Election 2020

Pelosi: Trump Was 'a Gentleman and Lovely' When They First Met

(AP Photo/Matt Slocum)

WASHINGTON – Sen. Joe Manchin (D-W.Va.) said Democratic presidential candidate Sen. Bernie Sanders (I-Vt.) defeating Hillary Clinton in his state’s primary was the “craziest thing” he has ever seen, adding that voters must not have been listening to Sanders.

“Craziest thing I’ve ever seen. If they were mad at her about her energy — what she said — they must not have been listening to anything from Bernie — Bernie is leave it in the ground. Leave it in the ground, by God, touch nothing,” Manchin said at the Peter G. Peterson Foundation’s Fiscal Summit. “Bernie would shut it all down.”

Manchin was alluding to Clinton saying that coal companies are going to be put out of business, which she later walked back.

Manchin also said Sanders can’t pay for his campaign promises. The former West Virginia governor said he spoke with Sanders about his own experience with paying for college. After his son failed out of college his first year, Manchin said he told him he would not pay for college unless he graduated on time when he went back. Manchin said his son ultimately finished on time.

“I said if they take a full load and graduate in four years, we pay for it. They’ve earned it. They got something. I guarantee you, let my son go, he’ll enjoy the nightlife as long as you pay for it, but it doesn’t resonate with Bernie, that doesn’t make sense,” he said.

Manchin told the audience that President Obama wasted his mandate in 2009 by going right to healthcare reform as America began recovering from the financial crisis. He also charged the Obama administration with not having any plan to take care of the loss of coal jobs happening in “such an accelerated matter.”

“I don’t think anybody really cares. I don’t think anybody really cares about it and just says, ‘good riddance.’ It’s just awful,” he said.

Manchin also lamented the White House’s lack of outreach to the former governors in Congress for advice on financial issues.
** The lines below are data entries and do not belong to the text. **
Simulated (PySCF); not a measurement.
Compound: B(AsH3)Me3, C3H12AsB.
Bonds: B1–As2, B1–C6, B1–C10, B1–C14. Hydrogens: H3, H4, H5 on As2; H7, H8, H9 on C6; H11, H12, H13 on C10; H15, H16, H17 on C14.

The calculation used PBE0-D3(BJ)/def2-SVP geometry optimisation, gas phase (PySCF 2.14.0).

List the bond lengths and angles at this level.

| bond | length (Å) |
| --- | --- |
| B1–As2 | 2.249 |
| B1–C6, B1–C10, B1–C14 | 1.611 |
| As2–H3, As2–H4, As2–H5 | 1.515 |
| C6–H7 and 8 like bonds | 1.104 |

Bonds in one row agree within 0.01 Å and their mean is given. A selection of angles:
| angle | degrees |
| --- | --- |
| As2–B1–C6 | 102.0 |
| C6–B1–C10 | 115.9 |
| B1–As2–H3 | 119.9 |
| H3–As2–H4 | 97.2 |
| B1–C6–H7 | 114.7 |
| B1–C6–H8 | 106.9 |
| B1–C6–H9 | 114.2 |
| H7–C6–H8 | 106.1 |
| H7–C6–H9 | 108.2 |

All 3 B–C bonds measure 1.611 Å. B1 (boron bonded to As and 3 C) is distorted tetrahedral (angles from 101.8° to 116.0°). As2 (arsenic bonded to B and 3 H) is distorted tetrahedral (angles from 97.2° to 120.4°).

“I would just say this to any new president coming in. If you have governors who are sitting in the body of Congress, bring them in, say, how did you work though some — we all had problems. How do you work through it? No one ever conversed with us, never asked us. Right now we have 5 D’s and 5 R’s and one independent. I don’t think any of us have gotten called,” he said. “We have a former governors caucus and I think we have a lot of insight and input we can bring to the table.”

During the summit, House Minority Leader Nancy Pelosi (D-Calif.) touted “pay-as-you-go” budgeting as a way to prevent the deficit from increasing since it requires new spending to be balanced with spending reductions.

“President Bush came in and threw PAYGO out the window – and I respect and love the Bush family, so it’s nothing personal – but threw PAYGO out the window, tax cuts for the high end, a prescription drug bill that gave away the store to the industry and two unpaid-for wars and the deficit turned around an $11 trillion swing, the biggest of any president to have that big a swing in the debt,” she said.

Pelosi was asked about Donald Trump saying he has a good relationship with her.

“Did he say that? I also read or see or something that he has contributed to me, which is not even true. He hasn’t said it,” she said.

“I’m respectful of the fact that Donald Trump has been — supposedly, we assume, been nominated — the people have spoken,” she added.

Pelosi said Trump was “a gentleman” when she first met him in his office years ago.

“He was a gentleman and lovely and all a sudden, it’s interesting, ” she said. “I have great faith in the American people; I think they’ll say we’ve had our fun, now let’s get serious.”

Pelosi told the audience she does not support superdelegates even though she is one. Sanders is behind in both the delegate and superdelegate count. Superdelegates are free to vote for any candidate at the Democratic convention.

“By the way, I am not a supporter of superdelegates,” Pelosi said. “I am one, but I don’t support them. I haven’t even endorsed yet because there should be no doubt that what the people say should be what the outcome will be.”